That was before George Floyd was murdered. You’ve seen the video, or you haven’t because maybe you don’t care, or maybe you don’t have it in you to watch such brutality being done to black bodies and souls—not anymore. Maybe you’re a person of color, and have carried around the intergenerational trauma of white violence inside you since before you even possessed language, or maybe you’re white and unaware of your own privilege.

But if you saw the video, I promise it echoed around inside of you afterword, made you realize the hollowness in your chest and in the system itself. I watched it, because as I’ve learned of late, your phone screen is just another kind of window to glimpse through.

That first night of protests, I wanted to be in the streets. My friend had gone with her whole family, armed with only a few N-95s. She sent me pictures, and feeling otherwise powerless, I edited them for her, so that she could post them with the faces of other protesters blurred and blocked out. Because we all remembered what happened to visible protestors last time. They ended up dead, didn’t they?
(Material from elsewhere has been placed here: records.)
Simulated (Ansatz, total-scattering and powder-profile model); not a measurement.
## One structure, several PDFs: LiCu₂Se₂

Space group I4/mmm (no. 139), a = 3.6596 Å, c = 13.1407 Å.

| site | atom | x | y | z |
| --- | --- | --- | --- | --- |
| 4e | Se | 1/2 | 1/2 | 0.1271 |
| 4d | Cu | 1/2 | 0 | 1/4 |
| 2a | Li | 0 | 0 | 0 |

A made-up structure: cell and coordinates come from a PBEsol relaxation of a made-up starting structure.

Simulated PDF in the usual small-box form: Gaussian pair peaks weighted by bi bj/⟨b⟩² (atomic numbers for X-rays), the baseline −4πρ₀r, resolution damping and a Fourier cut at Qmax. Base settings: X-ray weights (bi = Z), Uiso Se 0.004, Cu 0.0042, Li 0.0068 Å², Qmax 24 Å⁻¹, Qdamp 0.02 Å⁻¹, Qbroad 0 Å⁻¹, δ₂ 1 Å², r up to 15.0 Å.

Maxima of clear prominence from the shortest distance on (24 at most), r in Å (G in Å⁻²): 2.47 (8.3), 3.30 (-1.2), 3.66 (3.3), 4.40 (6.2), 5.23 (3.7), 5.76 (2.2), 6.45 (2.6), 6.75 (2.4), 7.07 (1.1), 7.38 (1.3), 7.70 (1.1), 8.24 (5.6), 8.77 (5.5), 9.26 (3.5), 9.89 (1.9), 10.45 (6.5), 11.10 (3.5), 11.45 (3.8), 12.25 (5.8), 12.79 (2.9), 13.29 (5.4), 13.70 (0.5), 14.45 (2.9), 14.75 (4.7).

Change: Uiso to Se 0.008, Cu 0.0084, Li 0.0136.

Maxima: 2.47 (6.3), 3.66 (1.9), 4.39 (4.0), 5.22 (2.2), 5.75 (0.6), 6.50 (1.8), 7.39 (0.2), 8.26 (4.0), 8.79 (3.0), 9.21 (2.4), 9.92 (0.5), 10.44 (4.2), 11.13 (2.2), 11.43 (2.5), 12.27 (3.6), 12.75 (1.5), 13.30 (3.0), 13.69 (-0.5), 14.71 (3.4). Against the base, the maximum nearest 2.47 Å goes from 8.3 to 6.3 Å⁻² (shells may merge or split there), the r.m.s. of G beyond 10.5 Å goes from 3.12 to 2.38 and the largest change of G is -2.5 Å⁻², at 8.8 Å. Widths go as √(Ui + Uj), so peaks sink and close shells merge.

I started posting pdfs for the books I had read that had been instrumental to my own understanding of race, and how it intersects with police brutality—Frantz Fanon, Toni Morrison, Octavia Butler, James Baldwin. Easy work. Friends wrote to me about escaping just before the cops rolled out the tear gas and rubber bullets. We made lists of people to check in on every day, some of them high schoolers who went to protests alone, so that I could call them and make sure they had survived the day.

Meanwhile, the city of Los Angeles enacted a curfew, a thinly veiled tactic to keep people from peacefully protesting. The white side of my family reached out to me about their outrage over all the “looting” they had seen on TV. I tried to reason with them for hours over Facebook messenger and zoom calls, more windows, although these seeming to look out onto nothingness.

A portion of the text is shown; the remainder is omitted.